Giant cranes are seen at the Hanjin Shipping container terminal at Incheon New Port in Incheon, South Korea. Photo: Reuters, Kim Hong-Ji

By Joyce Lee

SEOUL (Reuters) – Korea Development Bank (KDB), the lead creditor of Hanjin Shipping Co Ltd is considering lending about 50 billion won ($45 million) to help unload stranded cargo, a source with direct knowledge of the matter said on Thursday.

An estimated $14 billion of cargo was trapped on Hanjin ships when the world’s seventh-largest container carrier collapsed late last month, creating havoc ahead of the crucial holiday shopping season.

Giant cranes are seen at the Hanjin Shipping container terminal at Incheon New Port in Incheon, South Korea, September 7, 2016. REUTERS/Kim Hong-Ji/File Photo

The source, who was not authorised to speak to the media, declined to be identified.

KDB will discuss the matter with the Financial Services Commission and will make a decision on whether to lend the funds on Thursday or Friday, online news service Money Today reported earlier on Thursday, citing an unnamed KDB source.

The news follows Korean Air Lines, Hanjin Shipping’s largest shareholder, agreeing on Wednesday to lend 60 billion won to help unload cargo.

A KDB spokesman declined comment.

The airline’s loan is in addition to 40 billion won provided by the Hanjin Group’s chairman, and 10 billion won provided by a former Hanjin Shipping chairwoman.

If Korea Development Bank decides to lend, the total is still short of the 173 billion won Hanjin estimated in a court submission early this month that it needed to unload all cargo.

Accounting for additional costs such as charter fees and fuel costs incurred since the court receivership began, Hanjin now estimates cargo unloading costs could reach about 270 billion won, a Seoul Central District Court judge said on Thursday.

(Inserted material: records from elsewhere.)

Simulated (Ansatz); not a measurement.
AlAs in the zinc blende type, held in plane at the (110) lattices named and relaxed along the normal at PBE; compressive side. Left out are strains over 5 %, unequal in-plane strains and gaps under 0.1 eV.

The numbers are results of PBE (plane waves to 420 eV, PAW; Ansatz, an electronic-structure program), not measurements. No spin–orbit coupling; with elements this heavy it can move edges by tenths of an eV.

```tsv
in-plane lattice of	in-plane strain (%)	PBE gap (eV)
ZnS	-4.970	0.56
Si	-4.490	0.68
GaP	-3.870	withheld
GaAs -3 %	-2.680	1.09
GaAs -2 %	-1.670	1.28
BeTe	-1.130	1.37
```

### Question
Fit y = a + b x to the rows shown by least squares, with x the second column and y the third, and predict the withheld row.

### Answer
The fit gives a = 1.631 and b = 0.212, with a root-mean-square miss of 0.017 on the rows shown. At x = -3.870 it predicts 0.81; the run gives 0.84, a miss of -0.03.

Around 30 of Hanjin’s 97 leased and owned container ships have completed unloading, South Korea’s finance minister said on Wednesday. All chartered vessels have been ordered to be returned to their owners but dozens remain waiting at sea while funds are raised and protection from creditors is organised.

With debt of about 6 trillion won at the end of June and the South Korean government’s unwillingness to mount a rescue, expectations are low that Hanjin Shipping will survive.